Like any car event, a secret handshake is required to belong to this club, and the shared enthusiasm here is air-cooled Porsches, hence the literal German word for air-cooled – Luftgekuhlt. This definition stretches over the first Porsche 356 built in 1948 inside an old sawmill in Gmund, Austria and continues all the way to the last Porsche 993, which came off the assembly line in Stuttgart, Germany in 1998.

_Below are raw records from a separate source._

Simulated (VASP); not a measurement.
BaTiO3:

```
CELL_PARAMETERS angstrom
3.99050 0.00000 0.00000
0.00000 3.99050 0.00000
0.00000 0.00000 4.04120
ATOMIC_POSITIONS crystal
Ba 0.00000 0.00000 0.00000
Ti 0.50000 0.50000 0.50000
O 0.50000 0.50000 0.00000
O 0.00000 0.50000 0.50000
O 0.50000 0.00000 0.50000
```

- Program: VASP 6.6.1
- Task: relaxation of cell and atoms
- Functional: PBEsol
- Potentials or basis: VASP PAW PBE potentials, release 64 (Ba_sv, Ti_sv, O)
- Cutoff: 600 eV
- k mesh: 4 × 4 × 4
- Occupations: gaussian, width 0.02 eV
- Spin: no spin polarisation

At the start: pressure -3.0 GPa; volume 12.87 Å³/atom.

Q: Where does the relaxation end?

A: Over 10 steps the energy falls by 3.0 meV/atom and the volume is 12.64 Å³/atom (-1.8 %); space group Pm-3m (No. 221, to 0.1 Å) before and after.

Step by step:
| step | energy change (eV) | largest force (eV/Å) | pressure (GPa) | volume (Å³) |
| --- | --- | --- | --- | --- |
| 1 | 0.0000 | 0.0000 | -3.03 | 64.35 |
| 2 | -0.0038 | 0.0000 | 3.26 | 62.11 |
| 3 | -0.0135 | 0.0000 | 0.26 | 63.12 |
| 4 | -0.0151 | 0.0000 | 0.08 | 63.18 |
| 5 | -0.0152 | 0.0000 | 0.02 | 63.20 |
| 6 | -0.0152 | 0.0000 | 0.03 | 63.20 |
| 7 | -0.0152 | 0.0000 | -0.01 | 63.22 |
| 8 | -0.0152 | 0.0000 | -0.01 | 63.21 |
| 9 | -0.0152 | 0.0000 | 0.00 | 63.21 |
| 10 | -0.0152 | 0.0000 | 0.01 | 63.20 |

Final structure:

“When we started out, we just wanted to tell the story of Porsche, and we decided the air-cooled cars really did this,” says Long. “Now we’ve expanded a little with cars from Porsche motorsport, although maybe you’ve never seen them before. And there are family heirloom cars from regular 356 and 911 owners, and some have been modified for performance over the years. And maybe because I’m the son of a surfer who always had an eye for an old, bleached out surfboard at a garage sale, we have cars that look a little worn by time, too. Finally, journalist and Porsche guy Kerry Morse and photographer Jeff Zwart helped us arrange some cars in small groups that might tell you something about the story of Porsche or even challenge your idea of what a Porsche is.”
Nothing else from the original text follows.